Just took a look at A Disturbing Lack of Children too.
First, Bill. He’s a jerk, which is fine, because jerks exist, but he’s not really anything but a jerk. In his first three lines he calls Francis by the wrong name and tries to talk him into having a kid. And he’s been hiding hormone pills, but…it still feels like his death is really gratuitous. Especially because it’s followed by Francis thinking about the guy he’s got a crush on and dreaming about being cuddled. It’s intense tonal whiplash and made me think that Francis is incredibly callous. Even if Bill is a jerk, Francis just killed him, and then the very next paragraph talks about buff hunks.
There’s a number of ways you could try to fix that whiplash. First thing that came to my mind (and I’m not saying this is the only way to do it or anything, just an option that would keep me from losing sympathy for Francis): Francis doesn’t kill Bill, he makes him walk off into the wastes and says if he comes back, he’ll treat him like one of the marauders, and then instead of seeming eager and horny when he sees Bruce, he’s emotionally drained and Bruce comforts him.

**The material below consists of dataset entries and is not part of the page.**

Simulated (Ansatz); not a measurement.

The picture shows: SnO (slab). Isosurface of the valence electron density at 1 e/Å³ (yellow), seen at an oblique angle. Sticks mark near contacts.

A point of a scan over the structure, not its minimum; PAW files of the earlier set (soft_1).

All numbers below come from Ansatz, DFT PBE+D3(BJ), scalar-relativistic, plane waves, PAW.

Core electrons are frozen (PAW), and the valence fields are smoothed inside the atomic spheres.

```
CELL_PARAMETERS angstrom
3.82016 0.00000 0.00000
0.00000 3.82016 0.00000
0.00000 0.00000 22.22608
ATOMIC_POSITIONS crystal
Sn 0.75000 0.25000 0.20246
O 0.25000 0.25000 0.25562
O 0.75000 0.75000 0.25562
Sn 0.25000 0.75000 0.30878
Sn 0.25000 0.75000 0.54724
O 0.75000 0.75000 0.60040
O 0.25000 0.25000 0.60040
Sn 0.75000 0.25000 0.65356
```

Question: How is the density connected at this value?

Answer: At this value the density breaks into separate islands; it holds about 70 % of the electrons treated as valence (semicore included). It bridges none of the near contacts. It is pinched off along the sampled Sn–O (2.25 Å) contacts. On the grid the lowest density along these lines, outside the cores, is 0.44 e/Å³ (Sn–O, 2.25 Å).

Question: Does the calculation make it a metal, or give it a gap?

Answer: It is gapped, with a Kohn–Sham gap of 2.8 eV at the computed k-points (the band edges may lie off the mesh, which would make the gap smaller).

Some smaller stuff stuck out at me too. ‘My big, buff hunk’ definitely sounds more like the way you’d talk about a boyfriend than someone you like. That whole chunk feels a little bit too cutesy for someone who was just doing the gritty post-apocalyptic protagonist thing at the beginning of the story. You can totally do someone who’s outwardly tough but emotionally shy, but it feels like two entirely different characters, not someone with a tough exterior and a sensitive heart. Also, it’s hard to tell who’s talking in those long dialogue chunks without dialogue attribution.
The last paragraph’s tone is weird, because at one point he’s saying it’s not so bad, and near the end of the sentence it mentions killing marauders again and like…is constant killing really ‘not so bad’? That phrase makes it seem like he’s fine with the world the way it is, but it seems more like ‘best of a bad situation’ than ‘not so bad’.
On the whole, the conflict felt pretty loose and free of consequence for the protagonist, and once the conflict ends there’s a whole flirting and date scene still to go that doesn’t really reflect or add to it. A good story’s going to have a conflict, the protagonist is going to struggle to overcome that conflict, and then by beating it (or failing) they come away changed.
Anyway I’ve stayed up way too late but hopefully some of that will be helpful for you (and maybe others too???)